I Am He

The woman said to Him, “I know that Messiah is coming” (who is called Christ). “When He comes, He will tell us all things.” Jesus said to her, “I who speak to you am He.” (John 4:25-26)

I Am He

The identity of the Christ was always a great topic of dispute in the days of Jesus. In part because the Jews had been looking for the promised Messiah for more than 400 years and no definitive evidence of His coming had been established. Many were supposed to be the Messiah but were found to be false. To claim that one was the Christ suggested divinity. John the Baptist sent messengers to Jesus asking if He was truly the Coming One. The problem with Jesus was the people knew his (supposed) father was Joseph and His mother was Mary. Jesus was from Nazareth in Galilee. He had brothers and sisters and was a common man as much as any other man. For thirty years, Jesus had not appeared on the radar of interest to the Jews and certainly not the Romans. Everyone knew that when the Christ came He would come from the seed of David and from the town of Bethlehem, where David was from. Jesus seemed to not fit that mold.

On a certain day, Jesus was traveling with His disciples near the city of Sychar where Jacob’s well had been for more than a thousand years. As the disciples went into the city to buy food, a woman came to the well where Jesus rested. He asked her for a drink of water. She was startled that a man would openly speak to a woman; much less than a Jew spoke to a Samaritan. Always the teacher, Jesus knew the woman’s heart and began to implore her with a story of everlasting water. This intrigued the woman and she inquired how she might obtain such. Examining the life of the Samaritan woman, Jesus revealed her past by asking her to bring her husband. In fact, she was not married at the time but lived with a man. The woman had been married five times previously. Astonished, the woman perceived Jesus was not an ordinary man but a prophet.

The Samaritan woman defends herself by asking Jesus why the Samaritans worship in one place and the Jews in another. The Lord shows her that God seeks those who worship in spirit and truth. This impacts the woman as she acknowledges the Samaritans also look for the coming Messiah (who is called Christ). She tells Jesus that when the Christ comes, He will explain everything to them. It is then Jesus tells the woman that He is the Messiah, the Christ. To claim one is the Christ is very serious and while Jesus has performed no miracle, His knowledge of her past life strikes a responsive chord in her heart as she leaves her water pot and returns to the city. The Samaritan woman implores the men to come and see a man who told her all things she had ever done. She openly asks if Jesus could be the promised Messiah. At her pleading, the men come to the well to see Jesus. Many of the Samaritans who came to see Jesus believed in Him through the word of the woman who proclaimed that Jesus knew all about her life.

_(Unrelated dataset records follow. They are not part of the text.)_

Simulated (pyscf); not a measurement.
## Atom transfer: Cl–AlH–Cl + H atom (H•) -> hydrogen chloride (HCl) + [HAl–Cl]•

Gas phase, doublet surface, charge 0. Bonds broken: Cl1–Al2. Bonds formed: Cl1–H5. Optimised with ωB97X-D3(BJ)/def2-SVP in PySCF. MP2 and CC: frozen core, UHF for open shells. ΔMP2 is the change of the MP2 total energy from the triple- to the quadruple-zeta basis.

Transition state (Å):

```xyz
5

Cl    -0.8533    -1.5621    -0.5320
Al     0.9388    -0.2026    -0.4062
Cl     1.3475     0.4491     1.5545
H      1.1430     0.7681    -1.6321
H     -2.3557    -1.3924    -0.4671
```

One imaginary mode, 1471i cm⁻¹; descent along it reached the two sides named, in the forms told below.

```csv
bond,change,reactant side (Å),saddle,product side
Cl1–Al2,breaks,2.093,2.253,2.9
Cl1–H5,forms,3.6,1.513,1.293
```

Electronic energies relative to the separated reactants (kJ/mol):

Miracles were often used to testify to the divinity of Jesus as Christ. This was not the case with the Samaritan woman. The divine nature of Jesus was impressed upon the heart of the woman through the word. Jesus knew of her past which she freely acknowledged was true. Viewed by society as an outcast, the woman’s heart was open to the word of the true Christ. Jesus came to bring the disenfranchised, despised, and dejected souls to the Father. The coming of the Messiah would be more than to fulfill prophecy. Christ came to change the world. Through His gospel prejudice would be removed, darkness took away, and hope restored to a lost world. He was the Messiah to bring joy to the heart of humanity again. Only through His sacrifice as the Lamb of God would the true nature of the Messiah, the Christ be realized in Jesus. The Samaritan woman came to know the Messiah because she had a heart ripe for the good news of Jesus the Christ. It was then she experienced the fountain of water springing up into everlasting life. Messiah water. Pure. Holy. Divine. The water of Christ.